Cloud Street

Monday, September 26, 2005

If I drew a detailed map

Several months ago, I wrote (regarding the Wikipedia page on 'anomie'):
For what I'd want to know about a concept like that, that page is pretty dreadful. It veers wildly between essentialism (there is a thing called 'anomie' and we know what it is, across time and space) and nominalism (different people have used this combination of letters to mean different things, who knew?). What's not there is any sense of the history of the concept
I was reminded of this argument by Tom's recent comments on the 'penis envy' page ("I know this article on penis envy is bullshit, and it's been on my 'to do' list of things to fix for weeks, and I've got nowhere"). The problem here is that making things more complicated is a lot harder than keeping them simple. What's worse, the kind of people who are critical of other people's simplifications tend also to be critical of their own work, which means that getting the complicated version written and getting it right is a long and painstaking job. Which, in turn, means that in the absence of serious incentives it's quite likely not to get done. Wikipedia's native system of informal incentives breaks down, in other words, where the workload gets too large - and, when it comes to making things more complicated (and getting it right), the workload starts at 'large' and goes up.
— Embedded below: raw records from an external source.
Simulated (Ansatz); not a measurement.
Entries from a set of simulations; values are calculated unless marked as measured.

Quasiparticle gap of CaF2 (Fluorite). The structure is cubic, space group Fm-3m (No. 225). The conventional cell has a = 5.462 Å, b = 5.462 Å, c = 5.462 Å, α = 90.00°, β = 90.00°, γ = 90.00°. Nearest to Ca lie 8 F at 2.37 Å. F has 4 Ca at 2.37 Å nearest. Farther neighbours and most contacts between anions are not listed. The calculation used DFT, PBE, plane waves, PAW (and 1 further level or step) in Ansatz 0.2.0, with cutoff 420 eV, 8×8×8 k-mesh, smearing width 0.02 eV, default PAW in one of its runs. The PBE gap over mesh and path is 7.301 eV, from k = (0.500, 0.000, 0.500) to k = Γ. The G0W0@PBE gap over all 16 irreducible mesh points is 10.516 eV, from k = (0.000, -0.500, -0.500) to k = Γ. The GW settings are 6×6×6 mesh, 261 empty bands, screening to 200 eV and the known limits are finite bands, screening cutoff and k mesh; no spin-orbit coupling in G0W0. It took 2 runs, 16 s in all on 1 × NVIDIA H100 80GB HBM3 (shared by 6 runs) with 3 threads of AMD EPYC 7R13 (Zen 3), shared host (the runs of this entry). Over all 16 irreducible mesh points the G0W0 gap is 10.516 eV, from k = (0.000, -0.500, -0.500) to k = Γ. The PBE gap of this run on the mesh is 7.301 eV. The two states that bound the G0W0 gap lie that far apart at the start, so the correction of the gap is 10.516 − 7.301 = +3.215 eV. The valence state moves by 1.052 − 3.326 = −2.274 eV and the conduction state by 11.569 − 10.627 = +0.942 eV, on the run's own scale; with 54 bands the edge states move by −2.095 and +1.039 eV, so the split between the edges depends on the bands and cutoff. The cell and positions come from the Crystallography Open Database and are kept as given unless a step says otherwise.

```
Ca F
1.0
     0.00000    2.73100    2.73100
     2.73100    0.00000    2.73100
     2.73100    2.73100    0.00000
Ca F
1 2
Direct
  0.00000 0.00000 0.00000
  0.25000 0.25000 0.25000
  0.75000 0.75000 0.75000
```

I was talking about this stuff with a friend the other day (hi Chris!) when he came up with a proposal for filling the incentive gap. The idea is to mobilise peer pressure among the population of disgruntled complexifiers. What we want isn't so much an army of subject experts as a group of people who mistrust simple explanations and are good at digging out and writing down the underlying complications, in any of a number of fields. Hacks rather than professors, essentially - but good hacks. A list of apparently oversimplified Wikipedia articles could then be drawn up, and each one could be offered to names picked from the pool. I'll just reiterate that I'm not talking about people with expert knowledge, so much as perfectionists with inquiring minds. The Wikipedia articles I've mentioned left me with a stack of unanswered questions, which I'd happily devote a few evenings to answering if I was being paid to do so - or if I had any incentive to do so. A virtual tap on the shoulder from an online group of pedantic curmudgeons might just do the job.

That just leaves the task of assembling the group. Here, Chris made the brilliant suggestion of using PledgeBank. Something like this:
I will take part in a group of volunteers who will improve Wikipedia by correcting and extending inaccurate and simplistic entries on social science concepts, but only if another 99 people do so too.
I think it could work. What do you think?

2 Comments:

  • Seems like a good approach. I signed up for a Wikipedia account last week, but haven't worked through all the guidelines yet. The Wikipedia Portal page (when logged in, anyway) also points out things they think need doing.

    You may also be interested in http://bountycounty.org/ -- "Coding bounties for free and open source software projects." I haven't looked yet to see which is more in use.

    By Anonymous Anonymous, at 5/1/06 18:33  

  • The bounty comment above reminded me that Wikipedia itself operates a Bounty Board, where people promise to donate extra money to the Wikimedia foundation if their article of choice is brought up to featured article status. Here it is financial rather than social capital that is the primary focus, but one does not preclude the other; it is still a good incentive for a collective calling-to-arms.